In the context of commercial leases, courts generally construe contracts to impose a requirement that conditions be performed within a reasonable time, finding that performance within 21 years satisfies this requirement. See In Re Wonderfair Stores, Inc. of Arizona, 511 F.2d 1206, 1213 (9th Cir.1975) (reasonable time limitation for completion of building and approval of completed plans and specifications); Isen v. Giant Food, Inc., 295 F.2d 136, 137-38 (D.C.Cir.1961) (applying Virginia law) (zoning for commercial purposes must be obtained, if at all, within reasonable period); Wong v. DiGrazia, 60 Cal. 2d 525, 540, 386 P.2d 817, 827, 35 Cal. Rptr. 241, 251 (1963) (contracting party breaches unless obtains building permit and completes construction within reasonable time, necessarily less than 21 years); Singer Company v. Makad, Inc., 213 Kan. 725, 733, 518 P.2d 493, 499 (1974) (contract implies reasonable time for completion of construction).
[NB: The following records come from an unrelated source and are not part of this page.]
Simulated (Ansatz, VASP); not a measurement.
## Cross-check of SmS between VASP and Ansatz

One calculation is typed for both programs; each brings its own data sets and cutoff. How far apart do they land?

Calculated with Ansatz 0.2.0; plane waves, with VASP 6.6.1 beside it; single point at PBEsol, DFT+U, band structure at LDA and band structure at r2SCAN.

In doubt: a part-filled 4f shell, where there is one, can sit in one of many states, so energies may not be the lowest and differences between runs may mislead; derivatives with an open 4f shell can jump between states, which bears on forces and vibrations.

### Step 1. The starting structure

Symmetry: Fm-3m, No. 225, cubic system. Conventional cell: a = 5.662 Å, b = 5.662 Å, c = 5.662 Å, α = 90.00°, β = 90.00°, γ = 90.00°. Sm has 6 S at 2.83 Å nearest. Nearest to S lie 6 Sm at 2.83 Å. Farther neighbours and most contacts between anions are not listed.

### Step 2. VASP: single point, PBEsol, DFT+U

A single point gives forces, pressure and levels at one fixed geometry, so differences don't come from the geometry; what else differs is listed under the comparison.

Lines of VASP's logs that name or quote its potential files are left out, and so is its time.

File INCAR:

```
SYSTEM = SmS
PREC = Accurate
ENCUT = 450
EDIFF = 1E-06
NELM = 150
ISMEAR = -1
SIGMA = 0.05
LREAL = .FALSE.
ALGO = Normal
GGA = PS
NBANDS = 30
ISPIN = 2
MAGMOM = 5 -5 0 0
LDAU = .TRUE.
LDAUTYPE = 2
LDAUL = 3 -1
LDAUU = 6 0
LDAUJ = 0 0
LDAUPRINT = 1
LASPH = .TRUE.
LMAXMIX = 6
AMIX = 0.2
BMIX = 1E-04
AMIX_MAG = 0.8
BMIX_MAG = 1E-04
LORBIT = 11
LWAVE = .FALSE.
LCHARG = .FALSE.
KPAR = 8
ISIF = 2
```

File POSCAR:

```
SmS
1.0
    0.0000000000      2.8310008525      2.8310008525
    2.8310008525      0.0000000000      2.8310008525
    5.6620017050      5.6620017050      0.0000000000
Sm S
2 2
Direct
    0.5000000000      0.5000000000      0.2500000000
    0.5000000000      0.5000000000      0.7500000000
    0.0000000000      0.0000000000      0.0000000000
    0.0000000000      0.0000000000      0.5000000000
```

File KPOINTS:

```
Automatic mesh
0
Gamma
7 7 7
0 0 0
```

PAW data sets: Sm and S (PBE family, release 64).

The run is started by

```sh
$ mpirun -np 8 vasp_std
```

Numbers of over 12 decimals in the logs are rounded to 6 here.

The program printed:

At least one state has adopted the rationale of these lease cases in the context of contracts for the sale of land. In Rodin v. Merritt, 48 N.C.App. 64, 268 S.E.2d 539, appeal denied, 301 N.C. 402, 274 S.E.2d 226 (1980), the parties contracted for the sale of a tract of land which the purchaser intended to develop for commercial and residential use. Accordingly, the contract imposed conditions requiring the purchaser to cause the property to be annexed to the adjoining city and to be rezoned suitably for the planned development. The purchaser was also required to obtain state and local agency approvals and the necessary building permits for the comprehensive development. The agreement provided for closing of the sale 30 days following completion of these and other enumerated conditions. Id. at 667-68, 268 S.E.2d at 541.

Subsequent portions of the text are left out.